Sergi Bastardas spent a decade at Amazon and later at floriculture startup Colvin, and one thing kept bugging him: companies just didn't have enough efficient "human infrastructure" to manage the workers behind the scenes.

So in 2025, he and co-founders Nacho Travesí and Antonio Melé launched Orbio, an enterprise startup that uses AI agents to help businesses hire and manage frontline workers. On Monday, the company announced a $21 million Series A round led by Dawn Capital.

Orbio's customers already include Poke and YUM! Brands — the company behind Pizza Hut, Taco Bell, and KFC. Bastardas said customers are moving from pilot programs to full deployment. At behavioral health provider The Stepping Stones Group, Orbio now runs the company's entire US operation, and 20% more candidates are making it through to get hired.

The startup is tapping into a massive market: frontline workers make up about 80% of the global workforce, but most HR tech focuses on desk jobs. Orbio's AI agents handle everything from screening candidates to onboarding paperwork, cutting the time managers spend on hiring.

What Orbio actually does

The platform uses AI agents to automate repetitive tasks in the hiring workflow. Instead of a manager manually reviewing hundreds of applications, Orbio's bots screen candidates, schedule interviews, and even handle compliance checks. Once someone is hired, the system walks them through paperwork, training modules, and policy acknowledgments.

Bastardas said the idea came from watching managers at Amazon and Colvin struggle to keep up with hiring surges. "It didn't scale."

The money and the market

The $21 million Series A is a big bet on a space that has historically been underserved by venture capital. Dawn Capital led the round, joining existing investors who backed Orbio's seed round earlier this year.

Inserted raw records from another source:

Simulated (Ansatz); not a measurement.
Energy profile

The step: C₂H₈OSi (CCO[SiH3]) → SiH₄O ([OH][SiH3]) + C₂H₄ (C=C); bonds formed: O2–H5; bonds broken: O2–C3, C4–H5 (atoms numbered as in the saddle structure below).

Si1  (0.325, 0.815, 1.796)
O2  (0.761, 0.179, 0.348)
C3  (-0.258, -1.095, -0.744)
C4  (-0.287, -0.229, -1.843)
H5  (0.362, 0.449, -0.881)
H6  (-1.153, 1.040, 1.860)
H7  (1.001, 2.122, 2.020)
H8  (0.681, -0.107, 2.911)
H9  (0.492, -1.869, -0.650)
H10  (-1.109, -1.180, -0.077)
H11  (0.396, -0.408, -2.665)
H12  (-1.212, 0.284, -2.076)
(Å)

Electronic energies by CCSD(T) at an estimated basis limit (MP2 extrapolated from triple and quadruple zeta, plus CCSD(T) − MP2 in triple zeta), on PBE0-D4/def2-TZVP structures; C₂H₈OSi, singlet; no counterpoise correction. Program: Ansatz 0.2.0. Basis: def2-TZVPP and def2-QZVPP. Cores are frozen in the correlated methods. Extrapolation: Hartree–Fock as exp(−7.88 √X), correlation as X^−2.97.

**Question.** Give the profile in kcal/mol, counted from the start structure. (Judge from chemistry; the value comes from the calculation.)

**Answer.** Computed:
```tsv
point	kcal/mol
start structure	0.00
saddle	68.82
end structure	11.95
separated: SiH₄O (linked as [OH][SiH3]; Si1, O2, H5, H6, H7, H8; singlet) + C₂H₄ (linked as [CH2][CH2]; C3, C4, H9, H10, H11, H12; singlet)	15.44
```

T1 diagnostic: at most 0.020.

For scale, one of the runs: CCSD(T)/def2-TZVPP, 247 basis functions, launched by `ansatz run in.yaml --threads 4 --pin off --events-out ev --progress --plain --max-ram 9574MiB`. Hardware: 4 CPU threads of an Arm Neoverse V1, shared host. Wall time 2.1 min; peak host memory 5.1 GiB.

Frontline workers include everyone from fast-food cashiers to warehouse pickers to home health aides. Turnover in these roles can exceed 100% annually at some companies, meaning hiring is a constant, expensive churn. Orbio's pitch: automate the parts of hiring that don't need a human, so managers can focus on retention and culture.

What's next

Orbio plans to use the funding to expand its sales team and improve its AI models. The company is also eyeing international markets, though Bastardas said the immediate focus is on the US.

For now, the startup is riding a wave of interest in AI agents — software that doesn't just analyze data but actually performs tasks. If Orbio can prove its bots save time and money at scale, it could become a standard tool for companies that employ thousands of frontline workers.